If he concludes a nuclear deal with Iran that is, at best, only marginally better than Obama’s, then the implications for the Middle East and his presidency will be devastating.
In the two months since U.S. President Donald Trump agreed to a ceasefire with Iran after initiating a joint offensive with Israel against the Islamist regime on Feb. 28, the whole world has been wondering what he is going to do next.
He’s faced with a difficult choice. The president is under enormous pressure to end the war and lower gas prices—primarily because of the damage it’s doing to the Republican Party’s chances in the midterm elections and fears that renewed fighting will lead to casualties that will do even more political damage to the administration.

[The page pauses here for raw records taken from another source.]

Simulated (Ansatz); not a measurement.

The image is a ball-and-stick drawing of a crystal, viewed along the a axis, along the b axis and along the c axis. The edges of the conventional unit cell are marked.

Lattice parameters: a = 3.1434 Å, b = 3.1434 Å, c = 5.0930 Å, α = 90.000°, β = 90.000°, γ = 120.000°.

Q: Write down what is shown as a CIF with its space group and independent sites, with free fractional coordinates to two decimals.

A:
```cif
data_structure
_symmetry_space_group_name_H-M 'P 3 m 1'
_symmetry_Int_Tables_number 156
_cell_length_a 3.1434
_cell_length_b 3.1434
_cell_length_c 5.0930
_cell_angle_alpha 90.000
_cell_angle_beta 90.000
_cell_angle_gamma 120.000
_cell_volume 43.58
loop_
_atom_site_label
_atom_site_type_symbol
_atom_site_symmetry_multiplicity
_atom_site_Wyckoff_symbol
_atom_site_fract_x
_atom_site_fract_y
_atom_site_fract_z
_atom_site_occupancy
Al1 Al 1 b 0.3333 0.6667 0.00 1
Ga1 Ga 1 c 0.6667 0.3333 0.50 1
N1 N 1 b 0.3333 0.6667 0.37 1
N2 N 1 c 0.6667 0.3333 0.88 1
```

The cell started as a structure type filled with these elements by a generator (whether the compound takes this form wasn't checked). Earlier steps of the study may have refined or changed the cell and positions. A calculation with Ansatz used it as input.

But he also has to know that if he concludes a deal with Tehran about its nuclear program, then he will have to endure the sort of criticism that will infuriate him. Both his opponents and some allies will say—and not without justice—that he fought a war, but then settled for an accord that was little different from the one concluded in 2015 by former President Barack Obama, which Trump had bitterly criticized as dangerously inadequate.
Why was the war fought?
Indeed, if he ends the conflict with not only the Islamist terrorist government still in place, but ultimately strengthens and enriches it via relaxed sanctions and billions in released frozen funds, then it will be reasonable to ask why the war had to be fought. It will also be fair game to ponder what happened to the bold leader who had ordered strikes on Iran in June 2025 and again earlier this year, while demanding the “unconditional surrender” of a dictatorial Islamic regime that has been at war with the United States since it came to power in 1979.